Sunday, 17 January 2016

Architecture in Anime: It's use as a visual storytelling device among other things

Architecture is something I've been passionate about for a very long time. Since i was a wee lad in my southern African nation of origin (not South Africa) reading about what cool buildings were being constructed around the world in glossy magazines in fact. It's the art form that has the most impact on even the most casual observer as we interact with architecture every waking moment of our lives. Architecture for me is the design of buildings, structures, objects or spaces for a specific purpose. Be it simply for shelter, for a client, for oneself or for the art of it, you are very calculated in the way you approach designing something like this as you think about every single variable and try to account for as many different types of uses as possible. Most architects like their work to be flexible so it can be used for more than even the specific use they had in mind as you never know what the future holds for any building.

As much of an animation fanatic as i am, architecture is the art i chose to study in the end. There's several reasons why that's the case but to put it simply, I just love architecture. I've recently become more interested in analysing architectural essays by many great architects but never really read much discussion about architecture and its uses in other mediums of expression. Specifically in storytelling mediums such as film and animation. You tend to find more writing of that nature from individuals who are in those fields than from architects themselves. So here's a little analysis of architectures use in the medium of animation from someone that's kinda passionate about both.

So let's start off with my first observations on this. When you start watching a new animated show there are usually specific ways in which a show will use architecture as a visual storytelling device to establish what kind of world we are in. If it's a fantasy show, you see a lot of medieval castles and if its a sci-fi show you see a lot of lights and skyscrapers with more post-modernist architectural features you find are common in buildings that were designed with computer software. This is an easy way to establish what you can expect from the show in terms of feel. Architecture is most noticeable in animated shows when it's used to do this, establish the setting. Here's a great establishing shot from the first episode of Liden Films' The Heroic Legend of Arslan.

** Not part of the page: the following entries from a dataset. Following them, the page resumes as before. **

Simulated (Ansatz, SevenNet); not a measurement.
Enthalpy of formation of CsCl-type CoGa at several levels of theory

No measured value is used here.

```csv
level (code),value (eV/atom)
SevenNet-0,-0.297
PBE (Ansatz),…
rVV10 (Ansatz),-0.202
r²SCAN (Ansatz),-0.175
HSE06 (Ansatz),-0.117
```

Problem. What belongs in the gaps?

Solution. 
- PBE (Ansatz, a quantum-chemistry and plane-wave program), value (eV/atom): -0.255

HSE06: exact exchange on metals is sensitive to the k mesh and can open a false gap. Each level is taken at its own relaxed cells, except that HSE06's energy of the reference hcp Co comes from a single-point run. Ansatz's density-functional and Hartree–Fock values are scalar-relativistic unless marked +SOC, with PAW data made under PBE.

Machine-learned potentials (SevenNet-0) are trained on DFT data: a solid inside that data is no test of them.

With many eras having a recognisable architectural style this is a really easy way to get the viewer accommodated to the kinds of things to expect visually, however, it’s what a director does with this that really shows you how high their power level is. It’s all well and good to have a couple shots of a futuristic city but it’s how you choose to use the spaces the characters traverse to serve the story that really matters. Architecture is usually just the background of a scene and not generally the main focus so you have to use techniques to make that space that you have now established something that feels convincing as a place. Lets take a look at a couple of examples. If you're looking for a good example of architecture in an animated work, look no further than Akira.

Wonderful shot from Akira

The character animation in that movie is already top notch but in that film the architecture is as much a character as any of the people that populate it. Architecture serves to show you what mountains of expository dialogue can't. You get an idea of the state of the setting with the various places we get to see in the movie and the various states of disrepair that then inform the feelings of the characters. The design is also not too futuristic as to make no sense for the way it influences the characters. Its also visually interesting in the way that things are framed and lit to help tell the story. Everything about the architecture in the movie is designed in service of the narrative and the art director Toshiharu Mizutani and background staff did a fantastic job pulling this off. A lot of shots consist of the characters on the ground and you being able to see towering skyscrapers in the distance that show the disconnect between the characters we follow and the affluent people we never see that they are rebelling against. Showing this distance visually by showing the scale of the world the characters live in to the otherworldly scale of the affluent worked fantastically. 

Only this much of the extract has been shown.